|Teaching Conservation in Developing Nations (Peace Corps)|
|Appendix B: Nature Trails|
1. A nature trail is short (700m to 1.3 km). it should take from 30 minutes to one hour to walk. Visitors will be walking slowly, reading the interpretive materials at each stop.
2. A nature trail is constructed in the general shape of a loop; that is, it begins and ends at the same place, usually at the conservation center building. It should have a one-way direction which follows the interpretive plan.
3. A nature trail has signs or labels that explain something about features of the trail. Sometimes these labels have all the information written directly on them; sometimes the information is printed in a guide with numbers that correspond to numbered posts along the trail.

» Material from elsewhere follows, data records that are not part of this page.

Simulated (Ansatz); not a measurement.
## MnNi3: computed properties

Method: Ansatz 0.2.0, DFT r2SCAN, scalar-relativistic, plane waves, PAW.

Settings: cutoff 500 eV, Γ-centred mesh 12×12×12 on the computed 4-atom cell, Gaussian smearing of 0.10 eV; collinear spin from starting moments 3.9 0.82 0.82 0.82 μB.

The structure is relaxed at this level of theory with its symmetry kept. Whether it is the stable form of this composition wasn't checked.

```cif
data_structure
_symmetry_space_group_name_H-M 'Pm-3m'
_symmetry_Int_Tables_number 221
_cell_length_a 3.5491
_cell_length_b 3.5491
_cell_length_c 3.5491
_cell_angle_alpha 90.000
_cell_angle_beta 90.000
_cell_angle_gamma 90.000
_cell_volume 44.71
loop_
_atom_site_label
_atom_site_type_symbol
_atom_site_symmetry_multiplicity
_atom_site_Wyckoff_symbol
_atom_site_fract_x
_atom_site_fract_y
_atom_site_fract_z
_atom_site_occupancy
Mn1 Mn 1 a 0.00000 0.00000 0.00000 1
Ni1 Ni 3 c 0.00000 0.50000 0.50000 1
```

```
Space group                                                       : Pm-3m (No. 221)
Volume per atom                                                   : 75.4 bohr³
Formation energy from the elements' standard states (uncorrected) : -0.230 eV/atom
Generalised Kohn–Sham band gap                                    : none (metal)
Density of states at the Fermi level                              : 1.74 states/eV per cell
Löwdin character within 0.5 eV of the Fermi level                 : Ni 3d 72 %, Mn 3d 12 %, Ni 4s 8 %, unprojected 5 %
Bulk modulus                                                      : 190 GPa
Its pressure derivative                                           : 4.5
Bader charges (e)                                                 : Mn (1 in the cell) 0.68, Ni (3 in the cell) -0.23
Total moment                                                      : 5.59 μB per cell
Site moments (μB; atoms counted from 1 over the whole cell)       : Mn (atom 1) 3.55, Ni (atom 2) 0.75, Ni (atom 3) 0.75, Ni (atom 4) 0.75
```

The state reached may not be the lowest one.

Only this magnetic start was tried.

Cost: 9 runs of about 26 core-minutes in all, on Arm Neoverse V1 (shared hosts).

4. A nature trail is inviting. There must be a clear beginning with a wide section of smooth trail and a large identifying sign which points the way. It should be wide enough for two people to walk side-by-side, and dense vegetation should not form a wall at the sides of the trail. A rest stop is desirable.
5. A nature trail is easy to walk. There should not be any steep climbs, muddy places, rocks to climb over, or other obstacles. Visitors in street clothes should be able to walk the trail.
6. A nature trail is clean. A litter can with a sign ("Place Litter Here") should be placed at the entrance of the trail and at rest stops, and the trail should be kept free from litter.
7. A nature trail is well-maintained. Signs of wear must be corrected immediately to avoid major repairs later. Vegetation may have to be cut back from the trail regularly, and the trail should be inspected frequently for damage.